Anyone who talks about the causes of climate change cannot avoid one central concept: the greenhouse effect. This effect owes its name to the comparison of the earth with a garden greenhouse. Put simply: just as glass keeps the heat in the greenhouse, the greenhouse gases in the atmosphere keep the heat on earth. Greenhouse gases include carbon dioxide (CO₂), methane and nitrous oxide. They hold back some of the sun’s rays reflected back from the earth and thus contribute to the warming of the planet.
Without the natural greenhouse effect, it would be freezing cold on earth – researchers estimate that the average temperature would be -18 degrees Celsius, today it is +15 degrees Celsius. The problem: In addition to the natural greenhouse effect, there is also the man-made greenhouse effect. The most important cause of this human-created effect is the burning of fossil fuels such as coal or oil, releasing large quantities of CO₂. The CO₂ content of the atmosphere is constantly reaching new highs – and consequently the greenhouse effect is intensifying accordingly. The concentration of other greenhouse gases such as methane and nitrous oxide has also increased significantly – mainly due to the expansion of agriculture.
As a result, the average global temperature has already risen by more than 1 degree Celsius since the beginning of industrialization. Well-known climate researchers agree that this increase is due to humans. “There can never be absolute certainty – but the probability that humans are responsible for global warming is extremely high, close to 100 percent,” said Prof. Mojib Latif from the GEOMAR Helmholtz Center for Ocean Research in Kiel, for example, in an interview.

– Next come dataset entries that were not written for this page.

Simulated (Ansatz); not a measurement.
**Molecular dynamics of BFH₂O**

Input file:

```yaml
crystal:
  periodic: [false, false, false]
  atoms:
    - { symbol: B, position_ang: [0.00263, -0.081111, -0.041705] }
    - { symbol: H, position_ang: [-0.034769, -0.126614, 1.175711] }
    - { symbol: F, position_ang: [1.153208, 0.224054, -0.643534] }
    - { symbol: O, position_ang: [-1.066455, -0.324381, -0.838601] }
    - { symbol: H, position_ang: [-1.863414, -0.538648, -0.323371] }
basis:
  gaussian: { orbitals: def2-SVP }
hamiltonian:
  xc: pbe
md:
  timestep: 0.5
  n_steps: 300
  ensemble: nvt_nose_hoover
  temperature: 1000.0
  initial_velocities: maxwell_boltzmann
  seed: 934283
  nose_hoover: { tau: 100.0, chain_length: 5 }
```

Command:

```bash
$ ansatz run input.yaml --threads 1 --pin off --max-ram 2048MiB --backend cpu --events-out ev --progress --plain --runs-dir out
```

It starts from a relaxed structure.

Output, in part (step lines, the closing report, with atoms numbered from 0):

Prof. Ottmar Edenhofer, Director of the Potsdam Institute for Climate Impact Research and member of the independent Volkswagen Sustainability Advisory Board, expressed similar views. He said: “Today it is one of the best scientifically proven findings that mankind bears a decisive responsibility for the rise in global mean temperatures and climate change through the burning of oil and gas and through deforestation.” The speed of change is unique in the history of mankind.
Statistics show, June 2019 was the world’s hottest month since temperature records began in 1880. In Europe, June was more than two degrees above average. And: since 1950, the global average temperature has already risen by 1.32 degrees Celsius. Since 1850 it has risen by as much as 1.53 degrees Celsius.